This happened more rapidly and dramatically than even we could have expected. The German military leadership assumed after the Duce was imprisoned that the Badoglio regime intended to take Italy out of the war as quickly as possible. All the protestations by the reactionary clique of traitors in Rome about their loyalty and dependability were not able to convince us of the contrary. One does not replace a strong man with a weak one in order to wage war more energetically, as the lying Badoglio clique told us. The actions of the clique in Rome proved that they were committing treason on a large scale. There goal was not only to deceive us, but also to give our soldiers in the south over to the enemy. This treacherous betrayal was to be the payment for a better armistice agreement.

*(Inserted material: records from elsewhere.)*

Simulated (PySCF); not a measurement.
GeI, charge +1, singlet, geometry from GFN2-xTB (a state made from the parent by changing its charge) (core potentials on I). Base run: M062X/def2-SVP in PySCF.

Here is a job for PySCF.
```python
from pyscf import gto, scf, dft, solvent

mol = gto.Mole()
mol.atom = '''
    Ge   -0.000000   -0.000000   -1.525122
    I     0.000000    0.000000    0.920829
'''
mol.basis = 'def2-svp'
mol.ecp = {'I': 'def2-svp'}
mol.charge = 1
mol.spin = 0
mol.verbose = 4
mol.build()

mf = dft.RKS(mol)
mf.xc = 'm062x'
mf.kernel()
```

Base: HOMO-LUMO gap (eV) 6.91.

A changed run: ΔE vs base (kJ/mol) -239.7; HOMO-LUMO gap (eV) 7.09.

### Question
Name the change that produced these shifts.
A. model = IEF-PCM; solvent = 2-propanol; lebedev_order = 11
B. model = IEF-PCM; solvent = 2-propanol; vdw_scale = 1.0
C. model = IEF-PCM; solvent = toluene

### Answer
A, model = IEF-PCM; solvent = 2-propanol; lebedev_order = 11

The Badoglio regime did not want to leave the war in an honorable way, but rather at the cost of the Axis partner that Italy owes so much to since 1940. The king made the most pompous calls to continue the war and hold to Italy’s obligations, while military and political actions demonstrated treason of the most disgraceful and degrading sort. Spare us the necessity of going through the Badoglio regime’s treachery. Even thinking about it sickens us. There has never been a greater example of treachery in all of history. But it was a treachery that backfired, as the proverb has it.

The German leadership naturally drew cold and rational conclusions at the beginning of developments. The failure of the Badoglio regime’s treachery resulted from the German leadership’s countermeasures. Had it succeeded, the Reich would have faced the greatest danger of the war. Speaking from direct knowledge, we can say that only the Führer’s clear vision and wisdom is to thank for overcoming the danger. Despite all the hypocritical assurances of a treacherous king and his cowardly marshals, who even gave their word of honor as soldiers, measure were taken to defend German interests, despite scandalous disloyalty.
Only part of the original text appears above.